Recall from last time that our computers use a *little endian* number representation. This makes reading the
values of pointers and integers from memory dumps (like those produced by our `hexdump()`

function) more
difficult, but it is how things work.

Using position notation on bytes allows us to represent unsigned numbers very well: the higher the byte's position in
the number, the greater its value. You may have wondered how we can represent negative, signed numbers in this system,
however. The answer is a representation called **two's complement**, which is what the x86-64 architecture (and most
other architectures) use.

Two's complement strikes most people as weird when they first encounter it, but there is an intuition for it. The
best way to think about it is that *adding 1 to -1 should produce 0*. The representation of 1 in a 4-byte integer
is `0x0000'0001`

(N.B.: for clarity for humans, I'm using big endian notation here; on the machine, this will
be laid out as `0x0100'0000`

). What number, when added to this representation, yields 0?

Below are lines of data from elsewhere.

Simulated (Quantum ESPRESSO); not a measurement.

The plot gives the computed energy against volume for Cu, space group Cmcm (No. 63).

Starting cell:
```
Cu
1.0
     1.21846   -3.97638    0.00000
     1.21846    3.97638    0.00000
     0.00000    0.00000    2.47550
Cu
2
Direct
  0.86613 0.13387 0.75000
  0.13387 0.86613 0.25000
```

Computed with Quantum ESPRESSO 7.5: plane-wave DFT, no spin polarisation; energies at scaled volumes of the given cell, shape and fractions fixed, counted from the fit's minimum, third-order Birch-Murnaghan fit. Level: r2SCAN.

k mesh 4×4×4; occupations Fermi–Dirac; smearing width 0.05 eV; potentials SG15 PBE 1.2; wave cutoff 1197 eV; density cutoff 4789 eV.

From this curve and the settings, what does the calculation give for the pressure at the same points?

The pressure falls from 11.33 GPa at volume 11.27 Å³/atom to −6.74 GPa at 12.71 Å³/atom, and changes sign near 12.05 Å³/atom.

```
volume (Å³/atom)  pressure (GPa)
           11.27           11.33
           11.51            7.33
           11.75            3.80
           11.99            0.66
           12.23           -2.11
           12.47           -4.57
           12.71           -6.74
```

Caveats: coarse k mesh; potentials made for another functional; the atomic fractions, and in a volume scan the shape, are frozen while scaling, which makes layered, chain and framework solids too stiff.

The answer is `0xffff'ffff`

, the largest representable integer in 4 bytes. If we add 1 to it, we flip each
bit from `f`

to `0`

and carry a one, which flips the next bit in turn. At the end, we have:

0x0000'0001 + 0xffff'ffff -------------- 0x1'0000'0000 == 0x0000'0000 (mod 2^32)The computer simply throws away the carried 1 at the top, since it's outside the 4-byte width of the integer, and we end up with zero, since all arithmetic on fixed-size integers is modulo their size (here, 16

^{4}= 2

^{32}). You can see this in action in

`signed-int.c`

.
More generally, in two's complement arithmetic, we always have **-x + x = 0**, so a negative number added to its
positive complement yields zero. The principle that makes this possible is that `-x`

corresponds to positive
`x`

, *with all bits flipped (written ~x) and 1 added*. In other words,

**-x = ~x + 1**.

Signed numbers split their range in half, with half representing negative numbers and the other half representing 0
and positive numbers. For example, a signed `char`

can represent numbers -128 to 127 inclusive (the positive
range is one smaller because it also includes 0). The most significant bit acts as a *sign bit*, so all signed
numbers whose top bit is set to 1 are negative. Consequently, the largest positive value of a signed `char`

is `0x7f`

(binary 0111'1111), and the largest-magnitude negative value is `0x80`

(binary
1000'0000), representing -128. The number -1 corresponds to `0xff`

(binary 1111'1111), so that adding 1 to it
yields zero (modulo 2^{8}).

Two's complement representation has some nice properties for building hardware: for example, the processor can use the same circuits for addition and subtraction of signed and unsigned numbers. On the downside, however, two's complement representation also has a nasty property: arithmetic overflow on signed numbers is undefined behavior.

#### Summary

Today, we explored the `sizeof()`

operator in C, which allows programs to determine the size of types (including custom ones, such as structs you define) at compile time.
We also looked at how `typedef`

allows C programmers to define type aliases.

We also learned more about how computer represent integers, and in particular about how they represent negative numbers in a binary encoding called two's complement. Next time, we'll learn that certain arithmetic operations on numbers can invoke the dreaded undefined behavior, and the confusing effects this can have, before we talk about the memory layout of structures and general rules about collections.